How is the g-factor of intelligence calculated?

Question

I am currently reading Dr. Richard Haier's book The Neuroscience of Intelligence and I am a little confused about the g-factor. Note that I have no education in psychology outside of general ed courses at university.

I have two questions regarding the g-factor. What confuses me is for one, he does not go into technical detail about how the g-factor is calculated.

He does include this illustration:

Here we see that 15 mental tests are taken in groups of 3, where each group is correlated to a certain factor. So tests 1-3 are for reasoning, 4-6 for spatial ability, and so on. These factors then correlate to the g-factor.

I am wondering what is the methodology used to find the correlations between the tests and factors/factors and the g-factor? For example, I don't quite understand how they measure the correlation between the test and the factor given that the factor is abstract (ie. reasoning). I hope what I am asking makes sense. I am not asking how to perform linear regression or calculate Pearson's r.

My second question is about the statement in the book:

"Different mental abilities are not independent. They are all related to each other and the correlations among mental tests are always positive.... It strongly implies that all the factors derived from individual tests have something in common, and this common factor is called the general factor of intelligence."

Wouldn't this imply that all of the factors are multicollinear and make it difficult to distinguish which factors are most significant?

Answer 1

PCA or EFA: A standard approach to calculating a g factor would be to use principal components analysis (PCA) or exploratory factor analysis (EFA). Basically, you administer a broad battery of cognitive ability measures. Then you use these tests as variables in a PCA or EFA. This will partition the variance in the tests into a set of uncorrelated factors. The first factor will be the factor that explains the most variance in the tests. It is this first factor that represents "g". Typically, each test will "load" (or correlate) with this first factor, some tests more than others. The first factor will capture something that is common across most or all of the tests. I.e., it is g, for general factor, that measures cognitive ability.

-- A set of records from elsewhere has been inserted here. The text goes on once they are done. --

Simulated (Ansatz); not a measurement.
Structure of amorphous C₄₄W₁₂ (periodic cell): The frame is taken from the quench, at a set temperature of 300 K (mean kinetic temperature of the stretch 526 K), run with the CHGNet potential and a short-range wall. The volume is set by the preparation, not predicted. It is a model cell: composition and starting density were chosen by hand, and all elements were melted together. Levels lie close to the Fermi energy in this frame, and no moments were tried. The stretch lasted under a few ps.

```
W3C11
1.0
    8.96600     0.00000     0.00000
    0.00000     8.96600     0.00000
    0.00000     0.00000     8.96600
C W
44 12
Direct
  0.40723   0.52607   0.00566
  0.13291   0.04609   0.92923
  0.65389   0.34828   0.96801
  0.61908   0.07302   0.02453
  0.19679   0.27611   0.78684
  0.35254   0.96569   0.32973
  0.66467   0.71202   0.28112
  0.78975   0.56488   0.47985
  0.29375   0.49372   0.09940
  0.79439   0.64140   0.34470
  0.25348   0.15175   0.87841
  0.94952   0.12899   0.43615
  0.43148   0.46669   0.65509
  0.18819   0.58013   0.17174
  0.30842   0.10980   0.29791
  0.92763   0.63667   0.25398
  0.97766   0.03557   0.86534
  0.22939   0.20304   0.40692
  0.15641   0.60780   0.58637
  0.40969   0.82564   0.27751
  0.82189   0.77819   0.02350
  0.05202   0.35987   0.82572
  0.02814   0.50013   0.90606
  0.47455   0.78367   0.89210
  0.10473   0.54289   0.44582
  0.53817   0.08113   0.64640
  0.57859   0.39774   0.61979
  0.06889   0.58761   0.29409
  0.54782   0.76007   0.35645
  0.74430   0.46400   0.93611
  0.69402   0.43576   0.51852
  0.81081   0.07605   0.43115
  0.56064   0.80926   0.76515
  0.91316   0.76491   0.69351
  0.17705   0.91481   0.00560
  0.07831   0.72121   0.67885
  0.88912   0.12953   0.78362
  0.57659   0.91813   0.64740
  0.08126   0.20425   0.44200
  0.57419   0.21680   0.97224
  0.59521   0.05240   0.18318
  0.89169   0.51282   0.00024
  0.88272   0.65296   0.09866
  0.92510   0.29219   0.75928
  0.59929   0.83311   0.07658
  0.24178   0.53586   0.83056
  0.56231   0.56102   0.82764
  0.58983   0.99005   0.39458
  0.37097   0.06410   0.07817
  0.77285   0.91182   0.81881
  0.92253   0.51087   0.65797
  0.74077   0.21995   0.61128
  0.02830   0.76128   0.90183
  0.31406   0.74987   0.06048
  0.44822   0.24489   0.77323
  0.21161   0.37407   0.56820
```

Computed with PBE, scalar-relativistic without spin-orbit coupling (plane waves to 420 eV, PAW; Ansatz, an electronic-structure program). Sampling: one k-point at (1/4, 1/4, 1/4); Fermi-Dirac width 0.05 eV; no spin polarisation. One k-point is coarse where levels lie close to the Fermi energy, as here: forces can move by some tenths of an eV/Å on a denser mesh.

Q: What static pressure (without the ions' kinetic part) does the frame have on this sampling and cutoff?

An empirical finding is that almost all tests of specific cognitive abilities correlate with the general factor. And typically, the loadings are fairly substantial. I.e., the first factor is quite substantial relative to second and subsequent factors.

Confirmatory factor analysis: It seems that what you present is a confirmatory factor analysis. This is a variant on exploratory factor analysis. Basically, you specify which observed variables load on latent factors and all other possible loadings are constrained to zero. More specifically, this is a higher-order confirmatory factor analysis (CFA). It is higher-order because, there are two-levels of latent factors. I.e., tests load on domain-specific latent factors (e.g., reasoning, spatial ability), and these domain specific latent factors load on g.

The CFA estimation procedures will find the parameter estimates that best model the data (i.e., the covariance/correlation structure of the tests).

So in this case, we see that all the tests load fairly well on their domains (i.e., > .70) and all the domains load on g (> .65), although reasoning and spatial ability load a little stronger.

In general, multivariate statistics training in psychology (typically presented at postgraduate level and sometimes latter undergraduate-level) will cover these statistical techniques. Here's Bill Revelle's notes that cover some psyhometric theory: http://www.personality-project.org/r/book/

Wouldn't this imply that all of the factors are multicollinear and make it difficult to distinguish which factors are most significant? That's why researchers often focus more on g (i.e., the general factor). But yes, you are in a sense correct. Of course, you can still do multiple regression and such with correlated predictors; you can then look at things like semi-partial correlations to look at the unique prediction of any one domain.